2. As it does not appear to be possible at this time to create citable DOIs for sub-resources to a collection level item with CrossRef implementation of DOI, what is the plan for the EZID service?

Two part Answer: DataCite organization and EZID service

The EZID service is designed to allow users to obtain and manage long-term, citable identifiers either for individual or batched digital resources using the DOI or the ARK identifier schemes. The service can create and resolve identifiers on behalf of the user and also allow the user to enter and maintain information about the identifier ("metadata"). Eventually, the service will also allow the deposit of the object to which the identifier refers. The service is available via both a programming interface (an API that software can use) and a web user interface. The service is relatively new and explained more fully on the EZID website at: http://www.cdlib.org/services/uc3/ezid/index.html. Info about the EZID API can be found at: http://www.cdlib.org/uc3/docs/ezidapi.html.

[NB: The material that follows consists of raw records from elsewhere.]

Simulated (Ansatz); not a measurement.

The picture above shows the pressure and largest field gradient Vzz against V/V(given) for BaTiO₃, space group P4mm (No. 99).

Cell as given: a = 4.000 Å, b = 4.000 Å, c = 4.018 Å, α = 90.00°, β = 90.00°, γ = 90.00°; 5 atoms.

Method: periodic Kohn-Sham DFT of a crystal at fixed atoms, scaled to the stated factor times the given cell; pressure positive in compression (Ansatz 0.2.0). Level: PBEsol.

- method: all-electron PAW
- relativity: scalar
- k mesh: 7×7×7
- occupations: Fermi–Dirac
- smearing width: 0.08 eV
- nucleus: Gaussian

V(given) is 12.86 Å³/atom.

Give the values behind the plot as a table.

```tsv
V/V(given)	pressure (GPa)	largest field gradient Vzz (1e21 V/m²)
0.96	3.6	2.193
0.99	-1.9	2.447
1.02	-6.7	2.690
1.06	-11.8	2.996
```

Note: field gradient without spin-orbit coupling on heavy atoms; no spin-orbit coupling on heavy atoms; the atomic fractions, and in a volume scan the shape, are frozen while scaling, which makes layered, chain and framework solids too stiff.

The EZID service must be understood within the context of the DataCite, an international consortium of data creators and collectors to which CDL belongs. (See http://datacite.org/) This consortium has a number of international members who are working with scientific and technical data including national data centers and institutes such as the Australian National Data Service (ANDS), Canada Institute for Scientific and Technical Information, and the British Library. See the current list of members at http://datacite.org/members.html. This group is in the process of finalizing a set of descriptive metadata that they wish to recommend for use for datasets. I have received an early, public version of recommended metadata set (or "kernel" that was put out for public comment in August of this year ("DataCite Metadata Kernel for the Publication and Citation of Research Data"). The list includes both required and optional elements. The first five elements are intended to be enough to create a citation for any resource that has a registered DOI, i.e., [Creator] ([PublicationDate]): [Title]. [Publisher]. [doi:DOI]. [http:dx.doi.org/DOI]. The Metadata group is now in the process of re-drafting the metadata recommendations based on the fairly extensive feedback that they received with the expectation that the finalized list will be released by the end of this calendar year.

Some important facts to consider in using the EZID service:

1. EZID is available via a web based user interface designed for an individual scientist or data creator perhaps, and an API that can be integrated into other services, and probably facilitate batch use. The latter approach seems the one we should take for this project, especially as it could be used for both DOIs and ARKs. Practicability of the approach will need to be investigated by Yuechen, however.

2. At the moment, only University of California or DataOne partners can use the EZID service without prior negotiation with CDL. I suspect the ESIP Federation would not have too much difficulty negotiating use of the service for the testbed at least.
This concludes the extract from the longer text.